I’ve been back from Baghdad nearly three months now. Several weeks ago I got some shocking news that took me right back.
One of the Knight Ridder Washington editors called to say that a Knight Ridder translator had been murdered, shot up in a car near his family’s home in the middle of the night, along with his toddler daughter and his mother. He’s the husband of another KR translator who several of us have worked with and are close to.
“What a country,” my husband said, after expressing the same shock and sympathy I felt.
I said that it seemed to run on revenge.
Some military leaders get this. But judging by their official statements, some coalition officials seem oblivious to the deep and widespread anger and humiliation that many ordinary Iraqis feel. The other day there was a story about US intelligence admitting they were facing a broad-based Shia revolt and not just the ire of firebrand cleric Moqtadr Sadr and Saddam loyalists. Anyone on the ground could have said the same, months ago.
I wonder to what extent the decision-makers took all this into consideration when they concluded the only way to stamp out the insurgency was to clamp down hard, which has sometimes meant targeting the wrong families. I don’t have the prescription, but I wish those in charge had got out more and met ordinary Iraqis and “nationality Iraqis,” people who want the occupiers out, sometimes for religious reasons and sometimes for political reasons.

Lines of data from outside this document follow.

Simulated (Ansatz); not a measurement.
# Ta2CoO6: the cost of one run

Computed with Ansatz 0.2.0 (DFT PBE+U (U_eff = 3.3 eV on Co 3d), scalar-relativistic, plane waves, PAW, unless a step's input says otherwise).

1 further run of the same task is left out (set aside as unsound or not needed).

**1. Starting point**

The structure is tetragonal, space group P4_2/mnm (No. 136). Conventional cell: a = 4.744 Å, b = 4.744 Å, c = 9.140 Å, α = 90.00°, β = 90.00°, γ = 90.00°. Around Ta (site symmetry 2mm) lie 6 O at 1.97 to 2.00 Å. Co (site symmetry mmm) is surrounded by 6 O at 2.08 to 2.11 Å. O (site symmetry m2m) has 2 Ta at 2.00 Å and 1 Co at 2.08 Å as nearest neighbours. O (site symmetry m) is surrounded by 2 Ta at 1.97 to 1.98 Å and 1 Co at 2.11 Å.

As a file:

Some ordinary Iraqis would have sanctioned a get tough strategy. Many still blame the Americans for turning a blind eye to wholesale looting after the fall of Baghdad. They lecture Americans about the need to rule with an iron fist. But many Iraqis would have advised bringing on board more local experts, including more Sunnis; turning to actual leaders and technocrats rather than exiles; and treating people with respect.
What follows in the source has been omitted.